If you’re not into gaudy key rings or personalized chopsticks, there’s a rather unusual way to trace your travels through Japan, and it’s called a goshuincho.
Translated to mean “The Honourable Red Stamp Notebook”, you may have seen goshuincho clutched in the arms of visitors to shrines or displayed carefully at the counters of temples. These small, unassuming notebooks have a long history and are unique by design, making them the perfect souvenir of your trip.
With concertina pages opening to form a scroll covered in bright vermilion stamps and elaborate calligraphy, the simple covers hide a beautiful secret you can add to on each trip. Whether you’re backpacking and have limited space, or enjoy a more traditional reminder of your travels, this is an ideal way to take a part of Japan home with you.
Japan stamp books: The history and culture
Originally believed to have been a way of recording receipts for monetary donations or copies of sutra given to temples and shrines, the books are also thought to have been a way of proving your travel was of a religious nature during strict travel restrictions centuries ago. Most likely a combination of the two, the books have become a way of tracing pilgrimages for Japanese people, whether official (such as the Shikoku 88 Temple Pilgrimage) or more informal travel between sites. For those on the Shikoku 88 Temple Pilgrimage, some still use white robes, which they have stamped and signed along the way, in place of books.

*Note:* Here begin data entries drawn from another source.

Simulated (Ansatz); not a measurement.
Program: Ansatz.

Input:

You may have noticed the love for stamp rallies in Japan, be it at festivals, train stations or department stores, the bright red stamps and ink presses are ready and waiting. A more modern take on the traditional, the concept of collecting and recording is popular from children to pensioners, and provides a certain sense of satisfaction.
Although shrines sell ema (wooden plaques for prayer) or omamori (charms) for everything from studying to marriage, there’s something satisfying about the growing pages of stamps, all similar yet different, all tightly packed into a small unassuming book. As there is no prescribed order or specific collection to achieve, you can begin the longest and most relaxed stamp rally in Japan, stopping at almost any shrine or temple to receive a stamp and create a completely unique collection following your journey in Japan.
The book and stamps
Designed to open concertina style; when extended fully your book will read from right to left, like a scroll. As each red stamp is different and each priest/monk has their own style, no two books are the same. And when you have gathered a few it is interesting to compare the brushstrokes and designs. The books can really vary, from temple designs to traditional patterns or nature themes, some are incredibly rare. For example, a location in Mt. Koya has covers made of solid wood from the ancient and sacred Kii mountain range forests.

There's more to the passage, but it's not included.